The horror host show angle, which was also found in such horror radio programs as The Witch's Tale, was certainly laying the groundwork for the horror hosts during the SHOCK! THEATER television days. And much like traveling Spook Shows of the 1940s and 1950s, these horror radio shows became a thing of the past once television became popular and the public could watch horror movies instead of listening to dramatizations.

The Inner Sanctum brand name infiltrated very easily into the SHOCK! programming, as Universal had made six Inner Sanctum films in the 1940s, all starring one of the studio's top resident horror stars, Lon Chaney Jr., and all but one of these films was part of the SHOCK! package offered up by Screen Gems (which, of course, should be called Scream Gems for this post).

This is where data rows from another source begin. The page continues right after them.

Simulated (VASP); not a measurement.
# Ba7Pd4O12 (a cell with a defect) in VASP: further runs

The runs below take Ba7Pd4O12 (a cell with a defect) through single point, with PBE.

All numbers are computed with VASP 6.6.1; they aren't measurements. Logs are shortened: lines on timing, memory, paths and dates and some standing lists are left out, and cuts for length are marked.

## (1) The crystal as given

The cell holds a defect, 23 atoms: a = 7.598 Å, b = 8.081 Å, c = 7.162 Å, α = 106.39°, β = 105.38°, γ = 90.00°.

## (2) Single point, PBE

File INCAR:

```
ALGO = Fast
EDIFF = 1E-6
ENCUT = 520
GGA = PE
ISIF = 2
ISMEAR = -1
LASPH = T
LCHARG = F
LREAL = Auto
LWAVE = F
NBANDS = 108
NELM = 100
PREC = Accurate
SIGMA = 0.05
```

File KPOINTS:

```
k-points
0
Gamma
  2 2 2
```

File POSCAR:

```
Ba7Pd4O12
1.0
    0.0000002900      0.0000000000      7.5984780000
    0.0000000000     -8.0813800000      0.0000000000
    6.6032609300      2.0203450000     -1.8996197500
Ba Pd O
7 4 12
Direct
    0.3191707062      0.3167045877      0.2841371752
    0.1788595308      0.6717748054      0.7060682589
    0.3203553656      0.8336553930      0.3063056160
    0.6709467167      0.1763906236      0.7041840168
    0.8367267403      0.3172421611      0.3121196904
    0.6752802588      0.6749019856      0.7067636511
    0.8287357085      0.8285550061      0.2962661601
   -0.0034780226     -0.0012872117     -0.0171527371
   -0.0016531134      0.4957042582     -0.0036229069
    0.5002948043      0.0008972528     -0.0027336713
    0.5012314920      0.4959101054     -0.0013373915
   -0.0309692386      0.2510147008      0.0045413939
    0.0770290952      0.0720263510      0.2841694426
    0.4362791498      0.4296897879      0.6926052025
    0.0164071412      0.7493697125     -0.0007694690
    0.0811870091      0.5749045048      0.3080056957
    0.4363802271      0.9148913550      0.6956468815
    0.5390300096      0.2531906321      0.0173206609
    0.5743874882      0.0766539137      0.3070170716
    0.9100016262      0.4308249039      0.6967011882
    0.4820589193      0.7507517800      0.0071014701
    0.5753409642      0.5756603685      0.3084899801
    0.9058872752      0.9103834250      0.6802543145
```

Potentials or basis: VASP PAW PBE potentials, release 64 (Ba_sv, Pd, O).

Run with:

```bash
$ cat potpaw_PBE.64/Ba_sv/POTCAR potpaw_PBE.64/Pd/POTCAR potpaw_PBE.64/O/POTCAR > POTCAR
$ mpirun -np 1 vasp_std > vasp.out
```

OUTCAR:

The six Universal films in the Inner Sanctum series were:

CALLING DR. DEATH (1943)
WEIRD WOMAN (1944)
DEAD MAN'S EYES (1944)
THE FROZEN GHOST (1945)
STRANGE CONFESSION (1945)
PILLOW OF DEATH (1945)

STRANGE CONFESSION was the film that didn't make it into the SHOCK! package. It is these films that, after the popular classic monster films, are the most remembered by SHOCK! THEATER devotees.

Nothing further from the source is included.